Yield: 4 servings
|4||Chicken cutlets, skinless breasts =OR=- Veal scallops; 1 LB pounded if over 1/4 "|
|¼ cup||Flour, Salt & pepper|
|3 tablespoons||Olive oil; MIXED with|
|2 cloves||Garlic; smashed|
|½ cup||Chicken broth|
|½ pounds||Fresh mushrooms; sliced =OR=- canned; drained|
IN A HOT NO STICK pan; saute the garlic until it becomes light brown.
In the meantime, dust chicken cutlets w/flour and saute in oil until golden brown on both sides, (in garlic flavored oil). Do it quickly and lightly. Remove from skillet and set aside.
ADD the mushrooms and saute until wilted. Pour the ½ cup dry Marsala wine into the pan and scrape up the brown bits that are on the bottom. Add ½ cup chicken stock (your own or a good quality store bought brand) and stir very well, reducing the liquid in the pan just a little. Return veal or chicken to the pan and simmer (BARELY) for about 15 minutes. Serve over rice or noodles.
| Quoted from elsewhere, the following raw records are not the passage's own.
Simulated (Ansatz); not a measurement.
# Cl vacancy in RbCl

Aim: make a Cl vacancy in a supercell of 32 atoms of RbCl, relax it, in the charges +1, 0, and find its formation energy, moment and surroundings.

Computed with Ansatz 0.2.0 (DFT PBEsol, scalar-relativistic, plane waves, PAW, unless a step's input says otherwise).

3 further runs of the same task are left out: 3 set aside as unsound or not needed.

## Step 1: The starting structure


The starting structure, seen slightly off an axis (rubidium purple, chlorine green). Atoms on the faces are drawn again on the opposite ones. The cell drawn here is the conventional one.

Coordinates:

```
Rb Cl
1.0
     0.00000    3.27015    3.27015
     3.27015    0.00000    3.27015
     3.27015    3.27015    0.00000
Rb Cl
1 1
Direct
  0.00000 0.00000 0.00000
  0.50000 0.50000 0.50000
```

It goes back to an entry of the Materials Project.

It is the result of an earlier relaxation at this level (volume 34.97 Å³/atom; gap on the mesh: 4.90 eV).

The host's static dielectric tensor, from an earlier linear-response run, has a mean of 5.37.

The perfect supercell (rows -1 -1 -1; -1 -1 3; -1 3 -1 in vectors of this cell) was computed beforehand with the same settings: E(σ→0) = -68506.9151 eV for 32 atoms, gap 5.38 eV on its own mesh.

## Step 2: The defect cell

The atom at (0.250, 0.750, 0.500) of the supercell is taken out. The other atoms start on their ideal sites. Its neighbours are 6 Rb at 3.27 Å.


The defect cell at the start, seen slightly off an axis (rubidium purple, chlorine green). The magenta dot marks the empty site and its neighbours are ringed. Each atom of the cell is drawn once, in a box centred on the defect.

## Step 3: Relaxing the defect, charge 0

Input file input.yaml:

NOTE: I have always used fresh mushrooms; tonight I found that my fresh ones were not so fresh so I used two 3oz cans of sliced mushrooms. We could hardly believe our tastebuds; as good or better.
You can also hold this in a warm oven. It will wait for you.
Remember you can do this with veal as well. I think it is the easiest fanciest dish I have.